Shanghai Composite
The Shanghai Composite lost its gains made in 2015, despite the hope changes in pension funds investments would lift markets in Asia Reuters

China should not be solely blamed for the recent global markets meltdown, with mainland analysts putting the blame on the US monetary policy and falling oil prices.

The analysts say that Beijing's "culpability" in the market routing has been exaggerated, claiming that the US Federal Reserve and its policy direction were the real "enemy within".

Zhou Ling, hedge fund manager at the Shanghai Shiva Investment told South China Morning Post: "It is unfair to blame China for the market crashes. China's troubled economy and falling oil prices aren't news at all, but the sharp fall in the global markets appears to be an epidemic and all of them seemed to be entwined."

Another mainland researcher, Zhang Ming from the Chinese Academy of Social Sciences, told the China Business News that emerging markets, including China were the victims of the US Federal Reserve's rate increases. They led to a wave of currency devaluations that triggered capital outflows from the emerging countries.

"The gloomy sentiment that swept the global markets [added to] investors' worries about their financial investments," Cinda International Securities said in a report. "Mainland investors are panic stricken. They are expecting regulators to roll out more market-boosting measures."
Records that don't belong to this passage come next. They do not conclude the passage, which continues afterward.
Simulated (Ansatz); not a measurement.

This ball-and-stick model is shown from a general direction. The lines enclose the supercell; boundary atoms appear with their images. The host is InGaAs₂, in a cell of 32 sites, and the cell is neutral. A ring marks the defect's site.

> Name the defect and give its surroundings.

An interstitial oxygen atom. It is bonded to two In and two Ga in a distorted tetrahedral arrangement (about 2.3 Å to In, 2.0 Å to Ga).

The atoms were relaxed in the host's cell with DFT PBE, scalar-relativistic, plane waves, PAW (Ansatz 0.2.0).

Beijing StarRock Investment Management's chief strategist Yang Ling said: "The panic selling was overdone. The market is expected to bottom out in the near future."

The analysts had come out strongly against US Republican presidential candidate Donald Trump who has blamed the sharp falls in the global stock market on China.

Trump has been the most vocal in putting the blame on China, telling Fox News: "I've been talking about China for years. Because China's going bad it's going to bring us down too, because we're so heavily coupled with China. I'm the one that says you better start un-coupling from China because China's got problems."

New Jersey Governor and Republican candidate Chris Christie said that a market correction in China is "going to have an even greater effect because this president [Obama] doesn't know how to say no to spending."

He said Obama's administration had borrowed too much and exposed itself to China, a major buyer of US debt.

Fellow Republican candidate and former Hewlett-Packard chief executive Carly Fiorina mostly blamed the Federal Reserve, according to Reuters. "I think the stock market has hit record highs over and over again because the Federal Reserve has ensured, through its easy-money policy, that the stock market is the only place you can earn a return," she said, in reference to low interest rates in the US.